In today’s Gospel, St. John the Baptist finds himself in prison for having aroused the anger of the King with his harsh words of rebuke and warning. This is one of the most important tasks of the prophets: to call to a conversion of the heart and to preach against sin and injustice (cf. CCC, 2581). The prophet must proclaim the word that nobody wants to hear, but which we all really need to hear. The prophet makes us uncomfortable; he is a cause of annoyance for us because he tries to unearth our conscience, to bring it to light so that it can scrutinize our wrong actions.
For this reason, the prophet becomes a symbol of our conscience. In fact, he becomes an adversary to our evil desires, like our conscience. According to St. Dorotheus of Gaza, Jesus spoke of this adversary, that is, of our conscience, when he said:
Make friends quickly with your accuser, while you are going with him to court, lest your accuser hand you over to the judge, and the judge to the guard, and you be put in prison; truly, I say to you, you will never get out till you have paid the last penny (Mt 5:25-26).
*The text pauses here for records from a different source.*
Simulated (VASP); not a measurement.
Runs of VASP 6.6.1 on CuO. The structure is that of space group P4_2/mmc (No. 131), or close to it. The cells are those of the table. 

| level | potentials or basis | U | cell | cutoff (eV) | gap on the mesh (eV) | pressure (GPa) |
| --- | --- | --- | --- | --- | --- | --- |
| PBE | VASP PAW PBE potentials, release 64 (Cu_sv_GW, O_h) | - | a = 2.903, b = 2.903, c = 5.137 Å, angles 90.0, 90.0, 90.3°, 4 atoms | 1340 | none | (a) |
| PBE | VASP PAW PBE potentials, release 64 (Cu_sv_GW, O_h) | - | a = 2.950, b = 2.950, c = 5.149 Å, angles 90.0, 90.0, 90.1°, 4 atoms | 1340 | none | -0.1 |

St. John found himself in prison for having accused the King of his sins, for having been a witness to the truth. His imprisonment was a cause for merit because it was a testament to his fidelity. But if we don’t listen to our conscience, represented by the prophet St. John the Baptist, our conscience will betray the judge, who is Christ, and we will be placed in the prison of purgatory until we have been purified of our disobedience.
St. John the Baptist “completes the cycle of prophets begun by Elijah” (CCC, 719). Elijah, who arose like a fire, and whose word burned like a torch (Sir 48:1), appeared in Israel about 850 years before the birth of Jesus, and is “the father of the prophets” (CCC, 2582). During the eight centuries between Elijah and St. John the Baptist, there were 16 prophets, and their words form an essential part of the Bible. In addition to the call to conversion, the prophets had the task of forming the faith of Israel and of offering to the people a fervent example of prayer. However, the culmination of their ministry is found in their many prophetic announcements of the coming and the life of the Christ-Messiah who was to bring definitive redemption not only to the people of Israel, but to all the nations of the world.
An example of such a prophecy is found in today’s Gospel, in the passage cited by Jesus in the book of the prophet Isaiah, the prophet par excellence during the season of Advent. The text announces that at the coming of the Savior the eyes of the blind shall be opened, and the ears of the deaf unstopped; then shall the lame man leap like a hart, and the tongue of the dumb sing for joy (Is 35:5-6). Jesus cites this text to respond to the question of the disciples of St. John the Baptist. St. John had sent them to Jesus to ask if he was really the Christ. Jesus responds saying “yes”, and takes as a testimony the prophetic words enunciated by Isaiah. He responds to St. John, who was a prophet, with the words of another prophet. Since it is the same Holy Spirit which fills and speaks through the prophets, Jesus knew that St. John would immediately understand his statement.
However, St. John the Baptist was more than a prophet (Mt 11:9). While the other prophets had announced the Christ centuries before his actual coming, John the Baptist was the definitive Precursor who personally showed Him to us. He is the messenger announced by the prophet Malachi (cf. Ml 3:1) who would prepare the way before the Lord. He prepares this way calling us to conversion. Since the principle goal of the coming of the Lord is for him to dwell in our hearts, St. John prepares a way calling us to repentance. St. John wants to prepare our hearts precisely for the coming of the Lord, and we prayed at the beginning of this Mass to stimulate our hearts to prepare a way for Him to enter. This means that we as well have a prophetic task; we as well are called to be prophets—to announce Christ to ourselves and to others, and to prepare a way to welcome him through faith, hope, and charity.
But the best way to prepare our hearts for the coming of Christ offered to us by St. John consists in his humility. It is he who says that Christ “must increase, but I must decrease” (Jn 3:30). The road offered to us by John the Baptist is, in the end, quite simple. It consists in the humble recognition of our smallness, but also in the great and merciful goodness of God. Let us pray that this humility can truly purify our hearts for the coming of him who is gentle and lowly of heart (Mt 11:29).